This might get down voted to hell but I really don’t see any issues. If she is assuring you when she is sober that she wanted it and it gave her courage and when sober you agree you wanted it as long as she is thinking clearly, I don’t see the problem.
It would only be potential assault if you didn’t want it and she kept going or if she didn’t want it when sober. Yes, you could have not gone through with it but you did try to stop it and she persisted.
Again, it doesn’t seem like a problem.
I would say it doesn’t hurt to talk it through and you all have been friends a long time so you know each other. Just to validate while both completely sober that there are no weird feeling associated to it and you both want to move forward.
I know weed affects everyone differently, but in my experience it doesn’t change or blur the line on stuff like this the way alcohol does. Sounds like yall are into each other and you need to just quit beating around the bush (pun intended).

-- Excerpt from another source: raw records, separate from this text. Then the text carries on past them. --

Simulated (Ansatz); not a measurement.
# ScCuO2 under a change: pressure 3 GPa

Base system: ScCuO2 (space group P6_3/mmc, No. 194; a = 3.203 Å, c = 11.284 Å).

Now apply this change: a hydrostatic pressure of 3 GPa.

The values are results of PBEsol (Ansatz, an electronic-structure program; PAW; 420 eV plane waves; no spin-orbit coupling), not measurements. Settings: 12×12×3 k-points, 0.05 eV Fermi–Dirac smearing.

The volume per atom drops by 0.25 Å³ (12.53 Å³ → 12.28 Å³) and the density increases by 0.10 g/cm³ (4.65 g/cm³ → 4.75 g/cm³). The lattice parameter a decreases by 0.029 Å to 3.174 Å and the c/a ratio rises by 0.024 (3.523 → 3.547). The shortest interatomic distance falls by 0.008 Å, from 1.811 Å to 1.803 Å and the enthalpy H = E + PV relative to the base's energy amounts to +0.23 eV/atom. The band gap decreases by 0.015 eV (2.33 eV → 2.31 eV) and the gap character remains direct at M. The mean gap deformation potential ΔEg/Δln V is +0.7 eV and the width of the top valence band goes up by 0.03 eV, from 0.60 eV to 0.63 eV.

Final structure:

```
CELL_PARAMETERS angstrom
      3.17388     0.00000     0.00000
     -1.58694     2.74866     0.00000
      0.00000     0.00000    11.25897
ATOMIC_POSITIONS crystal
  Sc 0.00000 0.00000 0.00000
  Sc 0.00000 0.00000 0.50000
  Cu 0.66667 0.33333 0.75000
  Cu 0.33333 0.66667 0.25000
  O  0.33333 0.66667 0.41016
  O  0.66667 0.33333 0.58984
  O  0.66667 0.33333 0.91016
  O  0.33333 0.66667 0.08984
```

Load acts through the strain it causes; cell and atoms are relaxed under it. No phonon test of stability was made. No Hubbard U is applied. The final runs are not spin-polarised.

The only people who get to have a meaningful opinion about whether it was assault are the two of you. If you don’t feel like you were assaulted, then you weren’t. If she does not feel like you assaulted her then you didn’t. It doesn’t matter what anyone who wasn’t there and didn’t participate think may have happened.
My advice is to escalate this relationship and go on actual dates where romantic intentions are clearly spelled out.
I would have a conversation, so that you know where both of you stand, both with your concern about consent (and if she reassures you, all is OK), and where the two of you would like the relationship to go. Also, if you willingly participated in the activities that night, you were not assaulted (you can say no and then change your mind, unless you are forced).
I’m sorry, she has no recollection of that night because she smokes weed? That’s… not really a thing.
Was she drunk as well? Any other drugs? That would change this situation entirely
You have known her for 6 years and someone says assault? It takes a month to figure out if you want to stay clear of her or her of you. Things dont happen randomly after 6 years but ymmv.